In the wake of a catastrophes like Hurricanes Ian and Nicole, the unscrupulous, money-motivated and dishonest types tend to swarm devastated areas. Unlike lightning, misfortune can strike twice if property owners aren’t wary of scam artists posing as contractors or pretending to represent your insurance company.
While these storms have brought out the best in many people, unethical contractors, repair companies, vendors and others who operate year-round thrive in the frenzy following a storm.
Although many Citizens customers are in need – and seeking help – policyholders must also be on guard for a money grab disguised as a helping hand.
“Our investigators are working to identify unlicensed contractors and other bad actors,” Citizens’ Special Investigations Unit Senior Director Joseph Theobald said. “We don’t want these opportunists to take advantage of our policyholders when they are most vulnerable.”
Don’t Sign Your Rights Away! And Beware of Drone Salesmen
Like all fraud protection advice, these tips not only apply to those affected by catastrophes; they apply to all our customers. Citizens advises policyholders to refrain from signing anything, including an assignment of benefits (AOB) contract, before consulting with their insurance agent.

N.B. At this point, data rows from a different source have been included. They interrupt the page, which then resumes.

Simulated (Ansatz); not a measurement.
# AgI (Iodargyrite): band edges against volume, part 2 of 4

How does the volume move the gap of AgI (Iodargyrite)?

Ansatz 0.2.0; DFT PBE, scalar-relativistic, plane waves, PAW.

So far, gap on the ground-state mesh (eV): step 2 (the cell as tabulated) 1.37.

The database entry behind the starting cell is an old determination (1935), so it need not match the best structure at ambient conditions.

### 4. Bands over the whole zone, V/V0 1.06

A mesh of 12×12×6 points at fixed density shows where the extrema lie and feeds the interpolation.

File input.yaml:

Policyholders are most likely to be offered an AOB contract while making emergency repairs or when companies knock on their door soliciting business. It’s always a good idea for you to initiate the hiring of a contractor for repairs.
Speaking of someone knocking on your door, anyone representing Citizens should be able to produce valid identification so you know exactly who you are dealing with. To be sure you are interacting with your insurer, or a contracted adjuster sent by Citizens, make sure they know information only Citizens would know, including: your name, policy number, claim number, insured property address and the date you reported your claim.
A new law passed this year that requires adjusters – whether contracted by Citizens or one of our in-house adjusters – to provide customers with their Florida adjusters’ license number. This is also a good way to check if the person you’re talking to is legitimate.
After Ian struck, investigators noticed noncontracted drone vendors telling homeowners they could fly above their property and photograph their damage. Citizens has its own contracted drone services so our adjusters can get specific images needed to adjust claims. It’s free.
Other Activity to Look Out For
Policyholders have a right to retain public adjusters to assist with their claim. While most are reputable, many unlicensed public adjusters flourish after a catastrophe. Under Florida law, a public adjuster may not charge more than 10% of the value of a claim. Consumers also have 10 days to cancel a public adjuster agreement.
If your insured dwelling, detached structure or mobile home is a total loss, Citizens pays the policy value for the structure to you. Hiring a public adjuster who receives 10% of that settlement is not beneficial to the insured, as no adjustment is necessary.
What You Can Do to Protect Yourself
To reduce the chance of fraud, Citizens’ policyholders can file claims online using myPolicy, Citizens’ mobile-friendly, policyholder self-service tool. Representatives are also available 24/7 to handle claims calls at 866.411.2742. More information can be found in the Claims section of the Citizens website or by reading the Insurance Fraud Is A Serious Crime brochure on the site.
To report suspected insurance fraud, Citizens’ policyholders can call Citizens’ Special Investigations Unit toll-free at 855.748.8596 or submit a report online.
Customers can also contact the Department of Financial Services, Division of Consumer Services’ Insurance Consumer Helpline immediately at 877.693.5236.
Social media is a popular method for customers to request help. Citizens has verified accounts across many platforms. We've done this to help provide assurance that when you are contacted by us, you know it is legitimate.